Monday, March 28, 2011

Limited Perspectives

Barnett's essay is focused on the interests of the Pentagon and the United States government. Though the globalization of democracy and capitalism is its preeminent desire, such a state is interested in using its military power to define how that will happen for the rest of the world. Barnett insists that that "the Gap" between states like the Iraq(Non-Integrating) and the United States(Core) is the "standard of living". What standard is this supposed to represent? Is it clean water and enough food? Does it include healthcare and education? Is this standard of living a right or an earned privilege?

Globalization is an interest of state entities like the Pentagon and the World Bank. Although I too rely on money to exchange for food and education, shelter, et al, Barnett wants me to believe that the violence committed by foreign entities are kept in the "non-integrating Gap" by the gallant efforts of the United States government in "exporting security". This means trading arms for cooperation/oil/democracy. Even Barnett knows that total peace is not possible under this globalization, but that national borders must give way to security. I must admit, my money is good only as long as the base of the American economy, this exporting of security, continues unabated. My interests in getting more money are ultimately founded on maintaining my own "standard of living". It is rooted in violence. Cooperation.
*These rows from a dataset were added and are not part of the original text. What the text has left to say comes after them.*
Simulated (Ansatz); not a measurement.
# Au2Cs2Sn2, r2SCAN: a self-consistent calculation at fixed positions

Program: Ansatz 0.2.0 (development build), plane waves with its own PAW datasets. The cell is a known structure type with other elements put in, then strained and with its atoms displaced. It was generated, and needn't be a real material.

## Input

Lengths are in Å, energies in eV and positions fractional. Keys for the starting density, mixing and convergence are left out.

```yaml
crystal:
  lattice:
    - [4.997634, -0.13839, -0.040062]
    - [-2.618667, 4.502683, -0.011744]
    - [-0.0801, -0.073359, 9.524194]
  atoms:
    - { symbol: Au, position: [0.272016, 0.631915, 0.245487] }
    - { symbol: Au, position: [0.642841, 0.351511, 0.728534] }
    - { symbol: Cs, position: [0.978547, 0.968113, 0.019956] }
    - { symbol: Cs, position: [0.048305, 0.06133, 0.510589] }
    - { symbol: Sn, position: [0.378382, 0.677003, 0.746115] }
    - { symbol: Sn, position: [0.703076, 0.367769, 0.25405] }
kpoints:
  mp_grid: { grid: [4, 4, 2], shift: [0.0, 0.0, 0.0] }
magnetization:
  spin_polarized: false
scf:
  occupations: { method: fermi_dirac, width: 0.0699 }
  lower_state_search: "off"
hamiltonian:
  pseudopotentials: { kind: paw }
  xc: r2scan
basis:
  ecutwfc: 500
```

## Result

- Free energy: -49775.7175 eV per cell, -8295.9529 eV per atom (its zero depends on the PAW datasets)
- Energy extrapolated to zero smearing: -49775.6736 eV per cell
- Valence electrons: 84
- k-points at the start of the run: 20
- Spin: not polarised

Oil will run out. American democracy is corrupt and not really democracy, it is representative. Cooperation is based upon the interests of a few decision making representatives. Those people who are suffering in Barnett's Gap are not offered any other assistance by the forces of the United States except when it reacts to "system perturbations". Politics does not function is these environments, especially when the policies of this globalizing force are antithetical to peace. "Fight fire with fire"? This is the true face of globalization.

4 comments:

  1. Alex, thank you for this brilliant summary and critique. Great point about problematizing "standard of living." It operates in the Barnett like other hyper-abstract terms: "freedom,""democracy," etc. The contradiction, of course, is that when considering the "standard of living" that neoliberalism produces, the theory of "economic globalization" is that it asks for a stingy state that renege on the delivery of social services.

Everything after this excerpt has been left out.